Ivory's Story

Ivory's Story

Author:
Publisher:

Published: 12 August 2020

ISBN: 9781912950775

Ivory’s Story

Author: Eugen Bacon
Publication date: 12 August 2020
Publisher: NewCon Press
Reviewer: Justin Hickey

 

Mention dreaming or places of dreams, and many fantasy fans will think of the setting for Neil Gaiman’s comic book series The Sandman. In it, avatars like Death and Delirium populate a realm where humanity’s imagination bumps against all that’s eternal. The titular character evokes our shared hopes and fears in lines like, “What power would Hell have if those here imprisoned were not able to dream of Heaven? Lofty, sure. But Gaiman’s treatment of the concept is nevertheless a pop culture varnish.

Eugen Bacon, the African Australian author of Claiming T-Mo (2019), explores the Dreaming’s sacred roots in her latest novel, Ivory’s Story. The narrative opens in the Outback, near Darwin. An astrophysicist breaks from her work to enjoy the sublime rock carvings of animals in the Gorge precinct. Under fulsome stars, the scientist examines a “mosaic of legend, tradition and religion carved on rock, a limitless interdependence of spirit and land,” created by indigenous people. Then a shooting star cuts through the sky. When the scientist can’t find any evidence that a meteorite landed, she decides, “It was nothing more than a stupid star.”

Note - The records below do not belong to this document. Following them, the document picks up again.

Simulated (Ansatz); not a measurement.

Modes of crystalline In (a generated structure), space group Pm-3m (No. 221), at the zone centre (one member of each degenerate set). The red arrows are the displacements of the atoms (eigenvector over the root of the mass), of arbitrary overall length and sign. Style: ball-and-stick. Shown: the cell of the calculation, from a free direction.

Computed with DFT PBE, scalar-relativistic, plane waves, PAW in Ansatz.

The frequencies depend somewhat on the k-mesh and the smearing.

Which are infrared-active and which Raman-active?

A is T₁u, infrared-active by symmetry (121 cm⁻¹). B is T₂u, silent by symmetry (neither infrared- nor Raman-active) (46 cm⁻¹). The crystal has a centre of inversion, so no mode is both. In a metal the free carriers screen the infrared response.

Bacon next introduces Izett, a young orphan at St. Vincent’s, in Sydney. She wears an amulet, given by her mother, that burns anyone who tries to steal it. Though she makes friends, like the sickly Emma, Izett learns from uncouth foster families not to trust easily. In adolescence, she prefers the name Ivory. After a lousy night in a dive bar, she meets Professor Bahati Moody, whom she finds decent and trustworthy, so much so that, “She clung to the warmth of his lips, to his tenderness, and then to the current that flowed from his lips to electrify her whole body and float her mind.”

Bacon deftly cuts from this blissful moment to establish readers in the Valley of Dreams, indigenous village and launchpad for the surreal horrors in Ivory’s Story. Here, a man named Muntu, “tall as a pine” and “dark as night,” has made the grave mistake of loving Dotto, a twin and the carrier of ill luck. She’s also the daughter of “the shifty Chief Mezzanine,” who decides to scare Muntu for his transgression. The Chief ends up burning the innocent Muntu alive. This causes the land itself to seek vengeance on the tribe. Plants wither and game animals vanish. Ultimately, the Valley of Dreams uproots itself from the Earth and sails into the depths of space, remaining home to a small population.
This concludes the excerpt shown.